Under a new quota system, the number of women deputies will increase to at least 13 within the 132-seat Palestinian Legislative Council (PLC), up from its current total of five.

Over the last year, an unprecedented number of women have stepped forward onto the political scene following the parliament's adoption in 2004 of a long-awaited quota system.

It guarantees them a greater level of participation in political life at both local and parliamentary levels.

Many women have run in the ongoing municipal elections, the first in 28 years.

In the first round, which took place in the West Bank a year ago, a record 139 women took part in the ballot and won an impressive 52 seats on local councils -- nearly 17 percent of the total. Similar results have been recorded in subsequent rounds.

A record number of women, many of them Islamists, are also expected to contest the parliamentary elections on January 25.

One of them is Rasha Rantissi, whose husband Abdelaziz Rantissi was assassinated by Israel last year.

"Women in Hamas have played many roles, particularly in the municipal councils, so why not in the PLC?" Rantissi said to AFP at her home in Gaza City.

"We haven't seen the list yet, but all Hamas women are qualified to be on the list and be candidates of the PLC."

Sources close to the Islamist radical movement say the wife of senior Hamas official Ismail Haniyeh is also expected to run.

Wafa Abdel Rahman, director of media outlet Filastiniya and one of the activists who lobbied for the quota system, says some of those running for election are not necessarily advocating a women-centric agenda.

"Rasha Rantissi is not running as a woman but as the wife of somebody who was killed by Israel," she told AFP.

"She is running on the basis of her husband's legacy. A women's agenda is not part of (Hamas's) discourse."

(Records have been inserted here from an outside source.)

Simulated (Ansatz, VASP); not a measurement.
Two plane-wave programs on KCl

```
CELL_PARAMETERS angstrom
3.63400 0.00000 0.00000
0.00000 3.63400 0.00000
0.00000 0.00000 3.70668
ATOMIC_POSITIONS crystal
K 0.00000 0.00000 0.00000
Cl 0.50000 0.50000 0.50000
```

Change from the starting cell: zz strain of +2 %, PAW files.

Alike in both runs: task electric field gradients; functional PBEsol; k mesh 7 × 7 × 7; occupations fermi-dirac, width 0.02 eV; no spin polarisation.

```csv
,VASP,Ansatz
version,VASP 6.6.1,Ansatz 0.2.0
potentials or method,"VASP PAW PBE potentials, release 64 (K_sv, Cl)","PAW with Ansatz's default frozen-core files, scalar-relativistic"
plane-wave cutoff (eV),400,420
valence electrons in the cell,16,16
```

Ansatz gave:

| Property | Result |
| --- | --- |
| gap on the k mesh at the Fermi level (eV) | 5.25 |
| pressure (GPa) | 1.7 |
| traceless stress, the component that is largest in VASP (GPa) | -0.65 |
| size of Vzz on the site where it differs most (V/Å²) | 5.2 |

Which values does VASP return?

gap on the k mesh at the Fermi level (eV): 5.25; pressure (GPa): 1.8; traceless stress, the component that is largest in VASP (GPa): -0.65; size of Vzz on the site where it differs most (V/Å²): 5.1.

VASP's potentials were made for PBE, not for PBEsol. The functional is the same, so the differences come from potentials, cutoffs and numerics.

Rantissi is looking to follow in the footsteps of the former minister Intisar al-Wazir, the widow of the PLO deputy leader Abu Jihad who was assassinated in 1988.

"We have been fighting since 2002 for a women's quota system of 20 percent of PLC seats, so these elections are very important," Abdel Rahman said.

"Women's involvement in politics has definitely increased, but it's not about just having women represented per se, but about having women who can bring a women's agenda to the table."

Last week, Fadwa Barghuti, wife of the jailed intifada leader Marwan Barghuti, also announced she would run in this month's local elections.

"Before the introduction of the quotas, very few women were involved in politics," she told AFP.

"But now, there will be more than a thousand women represented in the local municipalities because according to the law, every municipality must have two women."

Women represent just over 47 percent of the 1.34 million registered voters in the Palestinian territories, and their entry into politics will definitely have an impact on the broader political picture, she said.

"This will certainly have an impact on Palestinian political regime because women represent half of the population in the Palestinian territories, and now we are represented in both the local and legislative councils."

Although the introduction of a gender quota was a start, women needed the courage to get more involved in politics, Barghuti said.

"Palestinian women need the training and the courage to reach the point where women are considered as no different from men on the political scene," she added.